Tata Steel, Semiotic Labs, IJssel Technologie, M2i

This project is funded by Stichting Technologiewetenschappen STW


Smart Industry program


Melissa Schwarz, PDEng (vacancy), Richard Loendersloot, Tiedo Tinga

PhD2 (vacancy), Nirvana Meratnia, Paul Havinga


Maintenance is vital in ensuring the availability, reliability and cost effectiveness of technical systems like Tata Steel’s production facilities. However, the degradation of systems is a dynamic process, governed by changes in both the system and its environment. To save on maintenance costs (replacements not too early) and increase systems availability (replacements not too late), the challenge is to achieve just-in-time maintenance. We therefore address the following research question: “How can advanced sensing technology and modelling of degradation and failure processes be used to develop a predictive maintenance concept for production systems?” The approach followed to answer this consists of four important steps.
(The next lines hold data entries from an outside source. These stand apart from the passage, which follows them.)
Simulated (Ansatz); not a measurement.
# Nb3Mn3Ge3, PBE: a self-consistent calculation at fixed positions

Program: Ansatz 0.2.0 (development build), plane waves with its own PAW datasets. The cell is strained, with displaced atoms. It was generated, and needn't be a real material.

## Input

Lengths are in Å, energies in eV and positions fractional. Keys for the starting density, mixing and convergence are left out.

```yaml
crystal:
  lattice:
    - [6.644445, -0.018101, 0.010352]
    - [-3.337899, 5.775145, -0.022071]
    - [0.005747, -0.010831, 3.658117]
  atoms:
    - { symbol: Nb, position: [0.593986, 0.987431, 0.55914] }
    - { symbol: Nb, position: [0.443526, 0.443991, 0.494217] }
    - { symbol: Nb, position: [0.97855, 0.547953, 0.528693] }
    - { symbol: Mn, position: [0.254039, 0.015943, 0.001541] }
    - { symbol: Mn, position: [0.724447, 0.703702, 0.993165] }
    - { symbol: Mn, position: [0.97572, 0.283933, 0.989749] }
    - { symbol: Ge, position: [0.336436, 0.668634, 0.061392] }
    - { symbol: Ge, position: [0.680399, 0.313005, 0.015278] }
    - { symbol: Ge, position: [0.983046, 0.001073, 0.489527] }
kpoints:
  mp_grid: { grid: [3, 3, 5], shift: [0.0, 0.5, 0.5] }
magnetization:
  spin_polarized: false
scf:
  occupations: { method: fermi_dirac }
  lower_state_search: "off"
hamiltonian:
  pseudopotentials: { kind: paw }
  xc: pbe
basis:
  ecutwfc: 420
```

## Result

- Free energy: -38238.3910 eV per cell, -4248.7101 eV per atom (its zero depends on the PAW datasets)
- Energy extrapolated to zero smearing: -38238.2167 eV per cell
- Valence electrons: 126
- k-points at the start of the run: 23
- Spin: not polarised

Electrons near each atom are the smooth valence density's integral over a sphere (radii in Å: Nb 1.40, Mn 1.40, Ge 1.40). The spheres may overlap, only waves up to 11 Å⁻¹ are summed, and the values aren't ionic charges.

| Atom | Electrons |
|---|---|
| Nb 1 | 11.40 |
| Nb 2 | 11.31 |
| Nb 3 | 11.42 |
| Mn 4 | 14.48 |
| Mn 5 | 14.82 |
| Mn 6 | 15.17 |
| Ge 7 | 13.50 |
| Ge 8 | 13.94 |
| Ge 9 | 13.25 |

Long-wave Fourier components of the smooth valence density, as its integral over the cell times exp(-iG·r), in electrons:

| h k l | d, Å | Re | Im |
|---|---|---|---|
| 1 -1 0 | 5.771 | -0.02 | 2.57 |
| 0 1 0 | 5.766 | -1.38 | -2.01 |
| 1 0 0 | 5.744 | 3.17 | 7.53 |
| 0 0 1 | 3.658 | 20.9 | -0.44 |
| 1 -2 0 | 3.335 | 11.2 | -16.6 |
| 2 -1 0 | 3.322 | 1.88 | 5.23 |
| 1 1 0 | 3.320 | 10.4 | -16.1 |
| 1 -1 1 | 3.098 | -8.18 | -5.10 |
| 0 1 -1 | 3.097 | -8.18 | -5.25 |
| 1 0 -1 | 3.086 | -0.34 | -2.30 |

Firstly the appropriate sensors must be selected to collect the relevant data (what, how and where to measure). Contrary to many other approaches we do not just deploy a large amount of sensors (big data approach), but aim to understand the critical failures of the system, assess the most relevant parameters and select the required sensor type, location and quality.

The second step will be to collect the required data in an efficient and flexible manner. While wireless communication in industrial environments is extremely challenging due to the high variability of the radio channel in terms of error rates, channel downtimes and error bursts caused by various equipment, one of the key challenges in developing a wireless sensor network is to introduce reliable and robust networking protocols that have real-time capability. This will be achieved by focusing on distributed scheduling for radio communication that enables autonomous operation by providing self-organization to adapt to changing requirements, available resources, and environmental conditions (e.g. interference levels). In addition, optimizing RF power and energy efficiency is of paramount interest to ensure reliable communication.

The third step is the development of models, based on the physics of failure, to predict the critical failures in the system due to e.g. wear, fatigue, corrosion or creep. The collected data on usage, loads and environmental conditions will be used as input for the models. As opposed to the common approach of data analytics, which heavily rely on training with historic data, a physical model-based approach has the advantage that not only previously encountered failures can be predicted.

The final step is to combine the data collection with the model development and demonstrate the integral concept on a real production facility. Tata Steel has offered the HIsarna steel production pilot plant as case study for this purpose. Once the prediction of component degradation has been realized, the information can easily be used for maintenance process optimization (i.e. planning / clustering) and solving logistic and resource planning challenges.